If you haven’t been inside The Rose Playhouse, that other seventeenth century theatre on the South Bank, it’s well worth a visit. Unlike Shakespeare’s Globe, the Rose actually stands on the spot where a theatre of the same name stood 400 plus years ago. A small, modern playing space overlooks a vast basement of rocky expanse preserved under inches of water, the partially excavated foundations of the old Rose (which functioned as a theatre until the very early 1600s).

That murky netherworld plays a powerful dual role in The Buried Moon: Miranda and Caliban Reimagined, the Rose’s compelling new two-person play by Laura Turner. When Cal, a re-crafting of Shakespeare’s half-fish, half-man from The Tempest, shines his torch over the railing into that Renaissance abyss, we can imagine the Fens of Lincolnshire – the marshes where the play takes place – as we look out over the shadowy remnants of the Shakespearean theatrical past from which The Buried Moon borrows (loosely) its characters and story. (The Rose was likely the home of Shakespeare’s earliest London premieres; The Tempest was one of his final plays so could never have appeared at this venue.)

In Turner’s adaptation, nimbly directed by Jake Smith, who makes effective use of the minimal stage spaces, Miranda (Georgina Hellier) is a lonely, bullied teen who records voice memos addressed to her dead mother, while Cal (Michael Kinsey) is a social outcast, playing hooky from school in a swamp-surrounded tent in order to escape his alcoholic mother.

Turner refreshingly shakes free of The Tempest’s omnipresent (and occasionally omnipotent) protagonist, Miranda’s father Prospero: “Who wants to be bogged down with parent stuff, anyway?” says this new Miranda. It’s all about these two adolescents, then, and Turner, Hellier, and Kinsey all dig deep, writing and performing a pair of believable kids, struggling on the periphery of their community, awkward and charming as they forge a fervent friendship, drawn magnetically towards each other on the marshes.

Turner’s dialogue usually resonates as real and honest, but she takes a few wrong turns. Two scenes needlessly feature voiceover stage directions – Hellier and Kinsey make it very clear they can act perfectly well for themselves. While the play offers a candid, serious examination of modern-day sexual assault, a scene that probes the definition of consent seems to tick all the talking point boxes a little too neatly. And Cal’s mistreatment of Miranda goes a step further than it needs to, ultimately undermining the clarity of Turner’s contemporary social arguments.
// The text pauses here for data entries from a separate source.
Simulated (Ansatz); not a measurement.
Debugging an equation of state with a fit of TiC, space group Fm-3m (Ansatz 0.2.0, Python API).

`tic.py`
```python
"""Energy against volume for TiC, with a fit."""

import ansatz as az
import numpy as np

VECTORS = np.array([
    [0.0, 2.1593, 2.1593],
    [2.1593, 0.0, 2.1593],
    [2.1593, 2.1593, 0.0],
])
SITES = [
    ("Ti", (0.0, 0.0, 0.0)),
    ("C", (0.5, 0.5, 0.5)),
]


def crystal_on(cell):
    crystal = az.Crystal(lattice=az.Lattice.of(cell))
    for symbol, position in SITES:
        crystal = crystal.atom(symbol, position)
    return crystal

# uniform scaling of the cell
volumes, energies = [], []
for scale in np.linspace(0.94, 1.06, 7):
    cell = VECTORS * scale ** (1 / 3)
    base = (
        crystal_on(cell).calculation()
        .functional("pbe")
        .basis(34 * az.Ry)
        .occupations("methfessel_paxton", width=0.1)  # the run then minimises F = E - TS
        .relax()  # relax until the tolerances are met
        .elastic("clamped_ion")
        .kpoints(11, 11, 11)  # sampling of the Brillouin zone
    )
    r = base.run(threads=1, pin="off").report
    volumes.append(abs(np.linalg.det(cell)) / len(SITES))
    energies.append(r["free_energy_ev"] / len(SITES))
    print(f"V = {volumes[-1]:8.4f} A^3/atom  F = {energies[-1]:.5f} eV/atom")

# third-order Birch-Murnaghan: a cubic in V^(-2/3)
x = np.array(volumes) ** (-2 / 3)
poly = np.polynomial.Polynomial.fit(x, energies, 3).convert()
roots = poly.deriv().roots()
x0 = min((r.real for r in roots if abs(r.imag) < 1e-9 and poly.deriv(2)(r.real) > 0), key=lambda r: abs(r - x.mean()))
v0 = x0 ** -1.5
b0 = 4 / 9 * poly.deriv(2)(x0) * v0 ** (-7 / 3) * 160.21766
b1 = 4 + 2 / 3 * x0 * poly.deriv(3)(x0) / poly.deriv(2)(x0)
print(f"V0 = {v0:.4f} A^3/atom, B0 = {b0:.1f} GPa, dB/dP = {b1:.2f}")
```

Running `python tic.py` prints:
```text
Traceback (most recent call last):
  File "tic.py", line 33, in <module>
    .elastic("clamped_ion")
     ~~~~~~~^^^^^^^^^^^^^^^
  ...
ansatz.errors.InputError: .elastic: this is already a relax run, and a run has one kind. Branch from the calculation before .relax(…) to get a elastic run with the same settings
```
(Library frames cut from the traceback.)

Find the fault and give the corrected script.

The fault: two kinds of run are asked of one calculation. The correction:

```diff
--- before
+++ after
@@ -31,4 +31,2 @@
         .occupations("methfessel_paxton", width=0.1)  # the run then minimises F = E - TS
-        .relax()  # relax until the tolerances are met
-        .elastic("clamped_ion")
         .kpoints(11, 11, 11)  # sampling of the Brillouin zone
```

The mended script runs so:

Given the smart, persuasive performances by both young actors, though, as well as the generally easy-flowing directness of Turner’s writing, these become relatively minor quibbles.

The Buried Moon, conjuring up the ghosts of the past as it tackles the hot-button concerns of the present, earns its stripes as a striking parallel text to The Tempest that may well haunt audiences’ future encounters with Shakespeare’s great late play.

The Buried Moon played at The Rose Playhouse until 13 May.